A less rigid approach to scheduling of working time offers win/win solutions for employers and employees

Amendments to Poland’s Labor Code that went into effect on August 23, 2013, introduced important changes in the rules for scheduling and calculating employees’ working time.

The amending act includes provisions designed to counter the effects of the economic crisis and allow businesses in Poland to operate more competitively. Lawmakers also sought to make it easier to create new jobs, allow employers and employees to keep up with new lifestyle trends, and bring employment regulations closer in line with the way people work today.

The key changes introduced this summer are discussed below.

Flextime

The amending act introduced the option of establishing a work schedule in which the employee starts work at different times on different days of the week, or even where the employee is given a certain time range during which he or she can decide when to report for work—an approach commonly known as “flextime.”

The introduction of flextime may be beneficial to both employers and employees. For one thing, it allows employees to finish work on certain days earlier than on other days. However, when flextime is used, it is still necessary to comply with the requirements for daily and weekly downtime for each employee. The standard for daily rest is at least 11 hours of uninterrupted time off each day, and the weekly standard is 35 hours of uninterrupted rest each week. Weekly rest should normally fall on a Sunday. A different day off may be assigned only if the employee performs work that is permitted on Sundays.

The amending act makes it clear that if an employee working under a flextime system begins work again during the same day, it will not constitute overtime. This was also the rule under a 2009 law known as the Act to Ease the Effects of the Economic Crisis on Workers and Businesses, which expired at the end of 2011.
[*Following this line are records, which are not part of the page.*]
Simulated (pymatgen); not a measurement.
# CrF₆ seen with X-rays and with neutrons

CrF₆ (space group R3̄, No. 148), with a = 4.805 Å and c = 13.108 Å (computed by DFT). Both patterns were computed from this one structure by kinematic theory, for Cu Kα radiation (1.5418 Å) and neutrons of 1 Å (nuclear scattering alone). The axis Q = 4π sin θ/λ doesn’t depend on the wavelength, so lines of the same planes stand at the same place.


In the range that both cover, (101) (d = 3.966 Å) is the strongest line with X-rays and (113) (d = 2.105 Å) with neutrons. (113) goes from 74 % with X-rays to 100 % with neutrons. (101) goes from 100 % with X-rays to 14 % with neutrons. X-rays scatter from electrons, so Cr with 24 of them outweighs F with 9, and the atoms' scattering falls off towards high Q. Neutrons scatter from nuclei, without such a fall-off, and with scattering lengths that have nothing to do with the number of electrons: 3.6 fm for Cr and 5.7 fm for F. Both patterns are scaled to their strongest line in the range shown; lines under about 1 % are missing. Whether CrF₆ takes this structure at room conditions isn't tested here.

It is important to note that an employee’s workday is not the same as a calendar day, i.e. a 24-hour period running from midnight to midnight. An employee’s workday is a 24-hour period beginning at the time the employee begins work in accordance with the schedule applicable to him or her. For example, if an employee begins work on Monday at 9 a.m., if the same employee starts working on Tuesday at 8 a.m., he or she will have started work twice during the same “day.” Because overtime cannot be planned, before flextime was introduced it was impermissible to establish a work schedule along these lines. Now, with flextime, it is permissible for the employee to start work again during the same “day” without charging overtime. Work schedules providing for different starting times or a range during which the employee may decide to begin work are introduced into collective labor agreements or through an understanding reached with the labor unions—or if labor unions are not in operation at the workplace, through an understanding reached with employee representatives appointed under the procedure in place at the given employer. The employer is then required to forward a copy of the agreement to the labor inspector within 5 business days. Flextime schedules may be introduced without the cooperation of the labor unions or employee representatives only upon written request of the specific employee.

Longer calculation periods

Under the amending act, it is now possible to extend the calculation period for working time and pay in any system of working time. The extended calculation period may not exceed 12 months.

The calculation period may be extended only if justified by objective or technical grounds or reasons related to organization of the work. The grounds for introducing an extended calculation period have been defined fairly broadly, which means that it should not be difficult for many employers to choose this option.

While permitting extension of the calculation period in any system of working time upon fulfillment of certain conditions, the Parliament did not eliminate the specific conditions allowing extension of calculation periods in an equalized working time system to 3 or 4 months. It may thus be assumed that when an equalized working time system is used, there are now two different procedures in place, and two different sets of conditions for extending calculation periods.

Extension of the calculation period to as long as 12 months may be made in a collective labor agreement or through an understanding with the labor unions, or, if there are no labor unions in operation at the workplace, by reaching an understanding with employee representatives appointed under the procedure in place at the given employer. The employer is required to forward a copy of the agreement to the labor inspector within 5 days after the agreement is reached.

Other solutions

The amending act has also introduced the possibility of establishing a work schedule for each employee covering a period shorter than the calculation period, but it must cover at least one month. The employer is required to provide the employee with his or her work schedule at least one week before the employee is to begin work under the schedule.

Work schedules may be made in written or electronic form. Significantly, the employer now has an obligation to establish work schedules, except in specific instances expressly identified in the Labor Code. These include cases where the employee’s working time is task-based, or where the employee works in a flextime schedule at the employee’s own written request.

An express provision has now been introduced into the Labor Code under which the time worked by an employee to make up for time off taken at the employee’s written request in order to handle personal matters does not constitute overtime. Meanwhile, the code now guarantees that such make-up time must not infringe the employee’s right to the minimum daily and weekly rest periods.